Wednesday, 6 July 2011
Eye of the Scorpion, by Ian McLaughlin (Big Finish Audio)
Ancient Egypt is an historical setting that has not been used terribly often in Doctor Who, so it is rather nice to have the place in this audio. Ian McLaughlin has given us a pretty interesting plot regarding the historically unrecorded Pharaoh Erimem, so it would have been nice for this to have been done as a pure historical. Unfortunately, he took the easy way out and gave us an additional plot about alien parasites that does not feel terribly original.
The Egyptian setting genuinely feels like a real place. One small detail did really irritate me and I felt it compromised the authenticity of the drama. That was the clacking sound of the footsteps. I know loud footsteps work best on audio, but it does not fit the historical background. For the most part Egyptians went barefoot, even Pharaohs and noblemen. When Egyptians did wear shoes, they wore reed sandals, a bit like flip flops. These would not have made the loud clacking noises in the sound effects. In an historical, details like this matter.
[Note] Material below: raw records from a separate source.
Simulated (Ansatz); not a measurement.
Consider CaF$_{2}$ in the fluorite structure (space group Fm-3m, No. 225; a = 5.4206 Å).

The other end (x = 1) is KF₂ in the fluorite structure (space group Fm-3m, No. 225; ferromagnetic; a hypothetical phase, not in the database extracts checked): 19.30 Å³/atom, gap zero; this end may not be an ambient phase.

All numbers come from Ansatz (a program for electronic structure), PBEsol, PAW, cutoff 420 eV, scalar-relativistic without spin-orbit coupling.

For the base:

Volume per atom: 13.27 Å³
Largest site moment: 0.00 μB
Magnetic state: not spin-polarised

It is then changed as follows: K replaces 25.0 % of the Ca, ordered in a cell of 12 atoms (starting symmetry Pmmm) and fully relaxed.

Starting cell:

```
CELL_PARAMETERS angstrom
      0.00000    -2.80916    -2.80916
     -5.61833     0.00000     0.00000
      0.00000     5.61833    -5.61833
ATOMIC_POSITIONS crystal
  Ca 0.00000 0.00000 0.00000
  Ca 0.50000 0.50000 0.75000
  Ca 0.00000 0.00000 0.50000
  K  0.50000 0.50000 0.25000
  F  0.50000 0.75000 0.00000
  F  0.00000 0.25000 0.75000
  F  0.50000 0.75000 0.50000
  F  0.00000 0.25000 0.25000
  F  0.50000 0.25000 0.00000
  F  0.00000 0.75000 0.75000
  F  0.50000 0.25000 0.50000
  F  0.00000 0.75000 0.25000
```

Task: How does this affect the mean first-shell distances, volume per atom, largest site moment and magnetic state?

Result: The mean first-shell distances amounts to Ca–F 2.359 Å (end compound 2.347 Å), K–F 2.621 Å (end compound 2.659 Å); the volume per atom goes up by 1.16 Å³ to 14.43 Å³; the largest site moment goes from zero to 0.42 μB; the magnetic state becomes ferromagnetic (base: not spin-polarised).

I'm a big fan of the Fifth Doctor/ Peri line-up. They work wonderfully well together. In this audio, Big Finish introduce a new regular character to interact with this team. This is the female Egyptian Pharaoh, Erimem, played by Caroline Morris. Erimem is an extremely interesting character and very well conceived, even if she does use anachronistic words like 'parasite' and hold sceptical beliefs that are not altogether convincing. Erimem quickly develops a wonderful relationship with Peri that continues to flourish in the following audios. Peri and Erimem seem to be a godsend for femslash writers who have offered some speculation about their relationship. After having to put up with the rather unsexy Evelyn Smythe, listeners may be glad to have two cute girls in the TARDIS.
Peter Davison gives the best audio performance that I have heard from him so far. Rather disappointingly, he is largely written out of one episode. Perhaps Ian McLaughlin was trying to capture the feel of an Hartnell historical. Nicola Bryant is also on top form and sounds rather like she is enjoying every minute of it.
Despite the irritation of the inauthentic footsteps and the deja vu of the sci-fi component, I found this audio massively enjoyable.